Hope China doesn't decide to invade Taiwan anytime soon…we're basically going to be in the **** chair for that one.


I think people casually dismissing the resources we've a used to prosecute this war are being very narrow-minded and short-sighted.

But since you're a military guy I'd expect to see some type of analysis regarding which of those munitions we'd need to engage in Taiwan before assessing how much it handicaps us.



A Pacific war is fundamentally a missile war.

China's entire strategy is built around massed missile fires designed to keep the US military OUT of the first island chain long enough to overrun Taiwan before we can effectively respond.

That means:

DF-21 and DF-26 anti-ship ballistic missiles targeting carriers

Massive cruise missile strikes on Okinawa, Guam, Kadena, Andersen, fuel farms, ports, and logistics hubs

Saturation attacks against air defenses and runways

Long-range strikes intended to degrade C2, ISR, and sustainment

The munitions CSIS is talking about are the backbone of surviving that opening phase.

Patriot/THAAD/SM-3:These are what protect bases, ports, logistics nodes, and carrier strike groups from ballistic and cruise missile attack. If those inventories run low, you start losing aircraft on the ground, fuel storage, ports, and air defense coverage.
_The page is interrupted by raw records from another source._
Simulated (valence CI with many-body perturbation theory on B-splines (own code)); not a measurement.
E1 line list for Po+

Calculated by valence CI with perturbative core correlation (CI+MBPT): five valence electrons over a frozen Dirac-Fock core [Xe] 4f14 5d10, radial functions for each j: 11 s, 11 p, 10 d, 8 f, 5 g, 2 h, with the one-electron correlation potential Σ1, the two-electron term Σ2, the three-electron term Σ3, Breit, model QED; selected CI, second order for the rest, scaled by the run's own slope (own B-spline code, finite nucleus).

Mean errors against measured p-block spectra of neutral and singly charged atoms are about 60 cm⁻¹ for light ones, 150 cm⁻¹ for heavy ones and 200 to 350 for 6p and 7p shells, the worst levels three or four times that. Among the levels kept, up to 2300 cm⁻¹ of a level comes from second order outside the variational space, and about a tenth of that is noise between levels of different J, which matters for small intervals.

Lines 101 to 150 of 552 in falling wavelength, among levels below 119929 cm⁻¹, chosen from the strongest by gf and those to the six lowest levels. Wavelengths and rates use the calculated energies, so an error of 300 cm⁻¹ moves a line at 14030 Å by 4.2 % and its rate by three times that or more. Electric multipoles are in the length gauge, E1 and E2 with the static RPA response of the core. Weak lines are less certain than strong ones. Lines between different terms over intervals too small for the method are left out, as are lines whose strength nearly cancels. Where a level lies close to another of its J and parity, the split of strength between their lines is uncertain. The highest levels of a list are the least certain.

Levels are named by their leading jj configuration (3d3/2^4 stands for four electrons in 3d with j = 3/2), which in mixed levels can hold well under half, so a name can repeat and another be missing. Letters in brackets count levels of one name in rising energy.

Tomahawks:These are among the few weapons we can fire in large numbers from submarines and surface ships at long range in the opening days of a conflict. They're critical for suppressing Chinese air defenses, radar sites, missile launchers, and command nodes before manned aircraft can operate more freely.

SM-6:Arguably one of the most important weapons in the inventory because it can do multiple jobs: air defense, anti-missile work, and even anti-ship strike.

The bigger issue is this:China has spent 25 years preparing for an industrialized regional war in the Pacific. The US spent 25 years fighting insurgencies while optimizing for low munition expenditure rates.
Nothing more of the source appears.